Philippine Supreme Court Jurisprudence


Philippine Supreme Court Jurisprudence > Year 1920 > October 1920 Decisions > G.R. No. 15245 October 30, 1920 - VICENTE PELAEZ, ET AL. v. DAVAO AGRICULTURAL & COMMERCIAL CO., INC.

041 Phil 138:




PHILIPPINE SUPREME COURT DECISIONS

EN BANC

[G.R. No. 15245. October 30, 1920. ]

VICENTE PELAEZ and EDUARDO DE RODA, Plaintiffs-Appellants, v. DAVAO AGRICULTURAL & COMMERCIAL CO., INC., Defendant-Appellee.

Vicente Pelaez in his own behalf and for his co-appellant.

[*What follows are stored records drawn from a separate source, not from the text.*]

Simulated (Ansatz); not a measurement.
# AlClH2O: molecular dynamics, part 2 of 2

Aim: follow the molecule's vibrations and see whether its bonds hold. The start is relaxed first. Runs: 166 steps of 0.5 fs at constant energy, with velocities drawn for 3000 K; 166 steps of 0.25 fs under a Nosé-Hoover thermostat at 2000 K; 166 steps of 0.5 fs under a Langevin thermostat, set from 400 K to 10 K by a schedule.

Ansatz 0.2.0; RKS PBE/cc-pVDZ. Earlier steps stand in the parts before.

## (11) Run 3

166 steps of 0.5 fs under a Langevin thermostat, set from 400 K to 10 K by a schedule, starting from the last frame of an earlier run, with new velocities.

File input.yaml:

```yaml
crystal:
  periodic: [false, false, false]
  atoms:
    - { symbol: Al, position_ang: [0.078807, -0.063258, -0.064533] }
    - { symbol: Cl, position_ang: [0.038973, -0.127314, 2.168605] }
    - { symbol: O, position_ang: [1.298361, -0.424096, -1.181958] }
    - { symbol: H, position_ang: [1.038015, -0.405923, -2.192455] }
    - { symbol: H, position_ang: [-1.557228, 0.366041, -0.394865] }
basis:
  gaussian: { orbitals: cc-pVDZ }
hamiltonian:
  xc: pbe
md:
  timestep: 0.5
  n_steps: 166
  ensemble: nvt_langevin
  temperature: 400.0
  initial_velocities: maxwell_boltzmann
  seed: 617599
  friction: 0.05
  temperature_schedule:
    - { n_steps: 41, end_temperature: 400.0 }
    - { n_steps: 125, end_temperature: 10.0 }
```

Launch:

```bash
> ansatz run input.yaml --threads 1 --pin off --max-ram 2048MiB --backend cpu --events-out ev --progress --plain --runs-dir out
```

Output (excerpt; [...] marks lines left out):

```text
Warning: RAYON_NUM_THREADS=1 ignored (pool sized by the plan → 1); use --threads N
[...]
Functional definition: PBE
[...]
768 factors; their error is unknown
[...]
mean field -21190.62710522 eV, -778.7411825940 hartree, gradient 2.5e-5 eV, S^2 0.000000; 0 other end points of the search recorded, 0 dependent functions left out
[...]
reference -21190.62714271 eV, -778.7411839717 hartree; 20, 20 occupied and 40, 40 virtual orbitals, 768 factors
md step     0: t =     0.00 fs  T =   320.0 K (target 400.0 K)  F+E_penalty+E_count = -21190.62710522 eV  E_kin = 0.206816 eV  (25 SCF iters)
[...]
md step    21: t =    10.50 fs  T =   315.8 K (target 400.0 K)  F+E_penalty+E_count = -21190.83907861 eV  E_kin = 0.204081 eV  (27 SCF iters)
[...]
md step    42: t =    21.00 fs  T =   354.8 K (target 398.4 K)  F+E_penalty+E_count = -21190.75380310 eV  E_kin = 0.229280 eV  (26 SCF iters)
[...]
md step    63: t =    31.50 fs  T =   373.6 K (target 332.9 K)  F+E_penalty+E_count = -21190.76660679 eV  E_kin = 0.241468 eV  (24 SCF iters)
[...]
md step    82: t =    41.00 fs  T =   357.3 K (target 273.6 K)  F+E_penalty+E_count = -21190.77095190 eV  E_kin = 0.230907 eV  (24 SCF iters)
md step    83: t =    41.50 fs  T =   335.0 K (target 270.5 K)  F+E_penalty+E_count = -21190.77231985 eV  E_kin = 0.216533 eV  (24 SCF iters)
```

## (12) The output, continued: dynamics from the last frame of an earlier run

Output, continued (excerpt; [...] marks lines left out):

No appearance for Appellee.

SYLLABUS


1. CONTRACTS; COMMERCIAL SALE: BY TELEGRAPH. — Telegraphic correspondence is binding only upon the contracting parties who may have previously admitted this medium of correspondence in a written contract. (Art. 51, Code of Commerce.)


D E C I S I O N


AVANCEÑA, J. :


The plaintiffs, Vicente Pelaez and Teodoro Roda, are coowners in Cebu of a launch called Emma. On November 22, 1918, Mr. Isidro Vamenta, acting in the name of the defendant, Davao Agricultural Co., sent to Mr. Pelaez a telegram of the following tenor: "State if willing to sell launch twelve thousand pesos, eight thousand pesos to be paid in cash and the rest at one thousand a month." (Diga si conforme en dar lancha doce mil pesos pagado al contado ocho mil resto mil pesos cada mes.) On the 29th of the same month- Mr. Roda sent to Mr. Vamenta the following answer: "Answer delayed by absence Pelaez and myself. We sell launch Emma according to your offer. Send money and four monthly promissory notes and state to whom to deliver launch. Address answer to Cebu." (Retraso contestacion ausencia Pelaez y mia. Vendemos lancha Emma conforme oferta suya envie dinero y cuatro pagares mensuales y ordene a quien entregare lancha dirija contestacion Cebu.) This answer reached Manila on the 30th of that month. On the 2d day of the following month Mr. Roda again telegraphed Mr. Vamenta in the following terms: "From Catmon I telegraphed you at wrong address accepting your offer for purchase of launch Emma. Am in Cebu awaiting your orders. Launch also here." (Desde Catmon telegrafie con direccion erronea aceptando oferta suya compra lancha Emma. Yo estoy en Cebu esperando disposicion suya lancha tambien aqui.) On the 4th day of that month, December, Mr. Pelaez also sent to Mr. Vamenta the following telegram: "Just arrived at Butuan. As to telegraphic offer for purchase of lauhch Emma I confirm acceptance according terms of telegram of partner Roda." (Acabo llegar Butuan referente proposicion hecha telegrama compra lancha Emma confirmo aceptacion terminos telegrama socio Roda.) On the 4th of the same month of December Mr. Vamenta sent from Manila to Mr. Roda at Cebu the following telegram: "Because of your dela in answering my previous telegram we are considering another offer for the sale of a launch here. Will try to break off this transaction in order to put that with your through." (En vista tardanza contestacion mi anterio telegrama consideramos otra proposicion venta lancha aqui procurare deshacer compromiso aqui para quedarnos con la de Vds.)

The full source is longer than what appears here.